Since I have been teaching the powerful practice that is Kundalini Yoga I am often asked to explain more about Mantra and chanting and why it feels so good.
‘Man’ = mind
A mantra is a tool for the mind.
It is also a vibration. There is a rhythm in the universe and we are part of that. The practice of yoga can be seen as a way to shut out the constant chatter of the mind and access this rhythm, which brings with it peace and contentment.
Ancient traditions have always seen song as sacred, and certain sounds particularly so.
The most commonly heard mantras used in yoga are syllables, words or phrases from sacred languages (like Sanskrit in traditional yoga and Gomurkhi ,often used in Kundalini yoga).
Mantra helps us consciously experience our own emotional world and natural rhythm, strengthening our inner balance and even elevating it. Chanting calls on positive energy and changes our vibration. When our vibration changes so does our influence on others.
On a day to day level, Mantra helps activate the parasympathetic nervous system taking us out of the fight and flight state which is increasingly our norm, and into ‘rest and digest’. Chanting helps stimulate the vagus nerve as does the rhythmic pattern of the breath. Using mantra can change the chemistry of the brain.
How to chant
Mantras are powerful both when chanted out loud, whispered, or repeated internally. They work on the three levels of consciousness. Once a rhythm is achieved, the practitioner can surrender to the sound. So instead of trying to silence the mind, we open a conversation between mind and soul.
The power of mantras are in the actual sound, the meaning, the sound itself, rhythm and the tone. The shape made by the mouth and the reflexology of the tongue on the palate can also have a powerful effect.

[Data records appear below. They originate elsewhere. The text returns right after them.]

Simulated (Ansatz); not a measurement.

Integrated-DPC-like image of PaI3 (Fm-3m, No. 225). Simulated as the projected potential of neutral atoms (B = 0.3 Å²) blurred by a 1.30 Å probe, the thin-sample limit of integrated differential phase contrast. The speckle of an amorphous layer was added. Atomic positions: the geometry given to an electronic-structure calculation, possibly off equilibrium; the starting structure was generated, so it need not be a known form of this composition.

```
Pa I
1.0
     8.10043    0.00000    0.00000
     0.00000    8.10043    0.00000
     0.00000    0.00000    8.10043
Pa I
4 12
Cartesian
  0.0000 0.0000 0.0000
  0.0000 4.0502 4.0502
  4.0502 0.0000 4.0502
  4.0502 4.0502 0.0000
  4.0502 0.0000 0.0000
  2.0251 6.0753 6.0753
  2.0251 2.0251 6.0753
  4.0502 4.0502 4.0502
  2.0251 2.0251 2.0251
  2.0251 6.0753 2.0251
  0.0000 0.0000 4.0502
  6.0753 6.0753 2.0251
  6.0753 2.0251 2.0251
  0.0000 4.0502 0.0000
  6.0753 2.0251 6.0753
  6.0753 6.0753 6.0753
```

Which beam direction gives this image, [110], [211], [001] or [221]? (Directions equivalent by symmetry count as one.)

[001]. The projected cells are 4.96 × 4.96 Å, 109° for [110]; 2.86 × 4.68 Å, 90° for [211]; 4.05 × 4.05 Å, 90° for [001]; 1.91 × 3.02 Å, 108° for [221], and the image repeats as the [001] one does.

Sacred sounds are universal and already inside each one of us. We just have to open up to them.
The ultimate goal of chanting is to achieve the Anahat – or unstuck sound or vibration which is in our hearts. This is when the nervous system vibrates without effort, becomes attuned to the infinite and experiences the realm beyond sound.
Another way of looking at this is that Mantras work with our Throat Chakra from where we speak our truth. The Throat is Chakra is closely connected to, and expressed the Heart Chakra, where we know our truth. It all comes back to becoming the best version of ourselves. Living in and from our Hearts.
Some mantras you will come across in our practice
OM or the Kundalini (Gomurkhi) version ONG
The one infinite creative energy. It is the primal vibration and should be chanted with the tongue hitting the upper palate of the mouth. This activates the pituitary gland and energises the brain,
Sat Naam – true identity
Sat Naam awakens the soul and gives you your destiny. Nam means to call upon, name or identify with. Sat Nam means Truth is my identity and I call upon the eternal Truth that resides in all of us.
Sat Naam is pronounced Sut Nom. Usually the Sat is to a count of seven and the Naam is to the count of one.
Sa Ta Na Ma
The individual syllables of sa ta na ma are letters in the Sanskrit alphabet and are also the linguistic root of Sat naam,”
The individual syllables are attributed as:
Sa — birth, beginning and the totality of the cosmos
Ta — life, existence and creativity
Na — death and transformation
Ma — rebirth, regeneration and consciously experiencing the joy of the Infinite
The “a” is pronounced like the “u” in up and only held for one beat.
The “Ta” and the “Na” are pronounced with the tip of the tongue touching the teeth. Changing the placement of the tongue changes not only the meaning, but also the vibratory quality.
Har – creative infinity
A mantra for prosperity. Develops will power.
Har should be chanted from the navel. The pumping of the navel accesses our source power. Then flick the tongue behind the teeth. The sound is actually more like HUD
Can I make up why own Mantra?
Modern day thought is that we CAN. Any positive belief/statement can connect to the power of the mind and help promote physical and mental health. And good old-fashioned singing from all traditions has a tremendous feel good factor. Our own language has a heritage and words that are rich in meaning. Constant repetition of words meaningful to us can bring positivity into our life.
Here’s a few to try:
“I create my own path and walk it with joy.”
“I will have a good day, because it’s my choice.”
“I listen to my body and give it what it needs.”
“I surrender to the flow and have faith in the ultimate good.”